This kind of emergent behavior cannot be detected by merely taking a snapshot of the
system and seeing what properties it has and how they stand with respect to each other. To
notice the emergent behavior you have to look at the dynamics of the system, how the higher-
order property becomes established and maintained. One of the things that happens in
emergence is that in order to explain the behavior of
E. coli
or the individual honey bee, you
have to appeal to things at a higher level of organization. There is a robustness of behavior in
the feedback mechanisms that tune the behaviors of the individual bees to the needs of the
colony. The whole exploration of the way in which these emergent structures are understood
and explained requires a fundamental shift in our mode of explanation. We have to give up a
certain kind of static view, in which we can explain higher-level properties by simply looking
at the components that constitute the system in an instant of time. It is not possible to explain
these higher-order properties unless we consider the dynamics of self-organization, feedback,
feedforward, and chaotic interactions. It is the dynamic perspective demanded by these
explanations that some frameworks for explanation have not been able to accommodate. That
is where the philosophical challenge comes from: explaining dynamic emergence.

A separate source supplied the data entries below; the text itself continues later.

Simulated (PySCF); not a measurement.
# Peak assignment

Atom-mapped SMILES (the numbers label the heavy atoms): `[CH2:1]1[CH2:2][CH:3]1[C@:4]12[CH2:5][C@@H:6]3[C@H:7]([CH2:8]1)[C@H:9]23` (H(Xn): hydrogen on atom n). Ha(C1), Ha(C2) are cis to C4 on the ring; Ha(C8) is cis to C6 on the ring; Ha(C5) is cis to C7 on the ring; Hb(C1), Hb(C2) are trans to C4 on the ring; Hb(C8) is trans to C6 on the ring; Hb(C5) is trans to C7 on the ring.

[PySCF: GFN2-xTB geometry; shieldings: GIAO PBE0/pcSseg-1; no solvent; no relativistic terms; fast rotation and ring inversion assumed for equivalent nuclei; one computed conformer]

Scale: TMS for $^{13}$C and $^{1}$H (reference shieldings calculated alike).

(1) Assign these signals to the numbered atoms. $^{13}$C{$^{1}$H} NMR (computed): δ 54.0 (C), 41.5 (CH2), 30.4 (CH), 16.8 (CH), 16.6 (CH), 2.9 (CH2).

Dynamic emergence satisfies the letter of the emergentist law. It has unpredictable
properties. The formation of these higher-level structures has been associated with chaotic
dynamics that are, by definition, unpredictable, as in bird flocking and in other mass
aggregate behaviors. Dynamic emergence displays novelty. The structures of the higher order
are not possessed by any of the individual components; they are not even possessed by an
aggregation of the individual components. They exist as a result of the dynamic interactions
between the components, the external context, and the internal context. Dynamic emergence
displays the gold standard of emergence: downward causation, when properties of the whole
change the behavior of the constituent parts, by both positive and negative feedback.
Meanwhile, the properties of the whole become stabilized by the behavior of the components,
permitting this kind of multi-level, inner causal dependence. There is a reductive character to
this phenomenon. We are not saying that this higher-level property emerges independently of
the components; however, to understand its properties and its stability, as well as the
properties of the components, you need to appeal both to higher and lower levels and to
downward causation.
Emergent structures and properties identify an important class of phenomenon that
require a revision in how explanations are generated. Philosophically, we need to represent
not just the presence or absence of properties but their dynamic stabilization, the unfolding of
new structures, new laws governing their behavior, and feedback and feedforward processes
that engage entities at multiple levels of organization. The need to appeal to multiple levels
requires non-reductive explanations and the appeal to the dynamics of behaviors requires
non-static explanations. We have to have new modes of explanation, because both reductive
and static approaches are inadequate to accommodate these new developments.